Now think about services that use nginx on every machine as a general purpose URL API interface. It's not uncommon, why bother re-inventing the HTTP server wheel. At a previous company, a service I ran would have cost $3.6 million a year in nginx plus licensing fees. Almost none of the added 'plus' features would have been at all useful.

If you see nginx plus as a way to pay for the core software then sure, maybe that cost is appropriate. I will not support them with per-server licensing of gated off features. Oh and by the way, nginx plus is closed source and is only available on a small handful of platforms, and doesn't always maintain the same release schedule as the open source version, all as a way of supporting their licensing scheme.

I would support nginx via professional services and support fees, but only in conjunction with the open source release. So it's up to them if they want that money or not.




Let me ask you this, most of the "premium" Nginx Plus features are specific to load balancing. You shouldn't need more than 2 or 3 load balancers right? I.E. load balancer in each availability zone or multiple regions? Beyond that use Nginx open source. This is exactly what I do.
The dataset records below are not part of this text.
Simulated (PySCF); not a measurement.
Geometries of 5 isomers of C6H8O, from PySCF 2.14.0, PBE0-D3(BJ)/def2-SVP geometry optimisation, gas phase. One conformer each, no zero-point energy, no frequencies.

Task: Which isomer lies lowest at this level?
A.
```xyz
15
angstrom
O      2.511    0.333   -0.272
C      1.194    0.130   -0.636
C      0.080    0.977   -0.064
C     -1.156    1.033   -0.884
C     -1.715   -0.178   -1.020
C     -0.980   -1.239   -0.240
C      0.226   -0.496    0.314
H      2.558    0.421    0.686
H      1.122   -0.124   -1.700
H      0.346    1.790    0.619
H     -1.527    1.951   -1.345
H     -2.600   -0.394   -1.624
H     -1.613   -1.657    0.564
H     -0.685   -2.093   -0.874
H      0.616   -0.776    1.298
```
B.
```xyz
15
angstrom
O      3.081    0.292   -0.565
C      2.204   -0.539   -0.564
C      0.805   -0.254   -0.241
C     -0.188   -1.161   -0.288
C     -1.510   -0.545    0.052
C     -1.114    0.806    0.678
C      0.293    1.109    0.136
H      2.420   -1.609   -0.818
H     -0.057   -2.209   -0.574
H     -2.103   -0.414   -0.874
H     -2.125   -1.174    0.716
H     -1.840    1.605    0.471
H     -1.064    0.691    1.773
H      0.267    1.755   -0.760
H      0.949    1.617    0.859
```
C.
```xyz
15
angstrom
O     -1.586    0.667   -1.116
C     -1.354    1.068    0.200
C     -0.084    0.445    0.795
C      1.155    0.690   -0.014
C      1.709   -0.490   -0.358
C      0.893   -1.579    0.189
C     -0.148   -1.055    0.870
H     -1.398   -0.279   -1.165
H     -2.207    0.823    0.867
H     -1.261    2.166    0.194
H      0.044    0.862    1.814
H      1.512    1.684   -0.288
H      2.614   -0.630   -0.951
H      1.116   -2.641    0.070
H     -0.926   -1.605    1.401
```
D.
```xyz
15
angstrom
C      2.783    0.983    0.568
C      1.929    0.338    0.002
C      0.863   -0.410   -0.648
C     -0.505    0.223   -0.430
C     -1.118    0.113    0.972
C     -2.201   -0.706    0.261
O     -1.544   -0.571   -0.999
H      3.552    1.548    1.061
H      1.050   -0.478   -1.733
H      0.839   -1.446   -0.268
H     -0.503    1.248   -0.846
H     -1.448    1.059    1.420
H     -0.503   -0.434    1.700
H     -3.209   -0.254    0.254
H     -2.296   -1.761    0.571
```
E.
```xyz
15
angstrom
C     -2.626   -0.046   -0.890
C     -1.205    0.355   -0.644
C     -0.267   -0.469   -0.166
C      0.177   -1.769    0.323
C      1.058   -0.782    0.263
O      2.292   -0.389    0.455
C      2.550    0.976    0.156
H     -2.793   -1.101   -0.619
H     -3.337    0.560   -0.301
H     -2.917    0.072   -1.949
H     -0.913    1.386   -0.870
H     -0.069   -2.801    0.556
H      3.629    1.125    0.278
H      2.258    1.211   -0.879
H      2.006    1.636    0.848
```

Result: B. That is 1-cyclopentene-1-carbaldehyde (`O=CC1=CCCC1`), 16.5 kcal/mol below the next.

Inexplicably, explicit cache invalidation is only a Plus feature. (!!)


But you should cache at the highest level right? Where you terminate ssl?


Why wouldn't you use caching internally, between services? Only caching user-facing files is a very limited approach.


I get what you're saying, but now you have two divergent nginx releases to maintain. nginx plus isn't simply nginx with an extra module, it is closed source and on a separate release train.

For instance, the last nginx plus release (R8) is based on nginx 1.9.9 (plus was released 40 days later). The previous is based on nginx 1.9.4 (plus was released 25 days later). It isn't a matter of life and death, but it is an annoyance and unnecessary.

At least with Varnish Plus, it's still the same open source server with proprietary modules added in. I understand that nginx wants to go that route eventually, but they're hamstrung by the lack of dynamic module loading for the moment.